Recent subprime mortgage applicants could find themselves in an unfortunate situation, especially if their mortgage broker or wholesaler used Mortgage Lenders Network USA, MLN, to fund the home loan.
MLN is known for providing loans to homebuyers that have less than perfect credit, who are also known as subprime borrowers. Since it can be difficult for these subprime borrowers to find loans elsewhere, through MLN, many have been able to purchase homes when they otherwise would not have been able due to the difficulty in obtaining funding. MLN has recently decided to stop funding these more risky loans.
Both mortgage brokers and homebuyers alike feel the sting from the decline in the subprime industry. Ultimately, it is the homebuyers who have lower credit who will suffer the most. With several billions of dollars in home mortgages being withdrawn from the industry, many homebuyers will be forced to seek other lending, and quite possibly housing, options. Because of their credit standing, some borrowers might not have the opportunity to purchase a new home, at least until their credit has improved.
There is a hint of good news. While MLN previously announced that closed loans would not be funding, it has been confirmed that Lehman Brothers Holdings Inc. will proceed to finance those loans that had already been closed. New mortgage loans for subprime borrowers will not be available through MLN.
Housing sales have been sluggish over the past few months, bringing in fewer applications for MLN and other mortgage lenders. Besides that MLN has seen an increase in the number of borrowers that default on their mortgages.
Without an increase in loans to offset the cost of collecting from defaulted borrowers, it seems that MLN has deemed it more profitable to pull out of the subprime lending industry. The company isn’t the first to stop funding low credit mortgages. Two other lenders, Capital Partners LP and Ownit Mortgage Solutions Inc, have also shut down their operations.
Problems for MLN began late last year when several millions of dollars in loans had to be sold at a loss because they had been provided to borrowers at arate lower than that of the market. Shortly after, issues in the subprime industry began making it harder to attract investors. This, of course, made it difficult for MLN to obtain funds to provide mortgages.

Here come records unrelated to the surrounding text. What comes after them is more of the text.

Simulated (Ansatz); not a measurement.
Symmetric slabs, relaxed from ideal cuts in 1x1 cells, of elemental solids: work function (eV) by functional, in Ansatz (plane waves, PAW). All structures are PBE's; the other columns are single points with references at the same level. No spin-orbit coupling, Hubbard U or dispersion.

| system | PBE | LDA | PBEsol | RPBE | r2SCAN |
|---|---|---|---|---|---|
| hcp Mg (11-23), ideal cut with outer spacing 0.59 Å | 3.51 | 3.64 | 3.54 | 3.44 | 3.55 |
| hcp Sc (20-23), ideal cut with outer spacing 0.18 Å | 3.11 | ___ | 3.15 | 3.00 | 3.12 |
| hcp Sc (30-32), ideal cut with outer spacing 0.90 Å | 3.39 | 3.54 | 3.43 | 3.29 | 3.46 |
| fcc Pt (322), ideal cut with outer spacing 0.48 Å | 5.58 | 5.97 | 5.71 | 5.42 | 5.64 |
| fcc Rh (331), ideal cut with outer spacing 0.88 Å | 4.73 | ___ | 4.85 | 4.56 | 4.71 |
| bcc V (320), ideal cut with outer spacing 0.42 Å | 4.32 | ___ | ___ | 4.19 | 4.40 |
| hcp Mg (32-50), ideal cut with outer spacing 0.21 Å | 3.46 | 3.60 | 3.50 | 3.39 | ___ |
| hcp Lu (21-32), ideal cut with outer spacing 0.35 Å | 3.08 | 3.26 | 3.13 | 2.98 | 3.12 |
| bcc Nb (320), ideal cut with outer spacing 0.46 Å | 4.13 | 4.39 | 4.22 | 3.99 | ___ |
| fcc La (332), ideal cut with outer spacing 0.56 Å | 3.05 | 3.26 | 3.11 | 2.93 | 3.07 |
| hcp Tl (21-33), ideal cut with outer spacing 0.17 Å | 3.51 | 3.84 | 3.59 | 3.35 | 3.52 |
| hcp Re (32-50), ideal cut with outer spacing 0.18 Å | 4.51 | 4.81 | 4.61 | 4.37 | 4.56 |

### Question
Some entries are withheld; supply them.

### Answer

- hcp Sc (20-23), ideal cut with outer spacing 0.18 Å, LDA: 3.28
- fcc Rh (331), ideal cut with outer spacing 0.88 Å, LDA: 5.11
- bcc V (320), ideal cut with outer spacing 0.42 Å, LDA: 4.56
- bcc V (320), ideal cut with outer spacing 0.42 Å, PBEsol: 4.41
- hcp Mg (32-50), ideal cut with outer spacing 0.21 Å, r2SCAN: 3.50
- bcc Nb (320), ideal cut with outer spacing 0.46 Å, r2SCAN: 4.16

If mortgage lending wasn’t hard enough already for subprime borrowers, MLN’s pulling out of the industry will only make it more difficult for them to purchase a new home. There is even talk that GM could be hurt $1 Million from the bad credit loan fallout.
If you have a lower than average credit score we recommend you shop for a loan now before the bad credit fallout gets worse and you still have a chance to get qualified for mortgage.
Mortgage Lenders Network is not the only lender to have a problem this year. Fremont General had its sub-prime lending unit shut down by the FDIC. New Century has also stopped taking loan applications.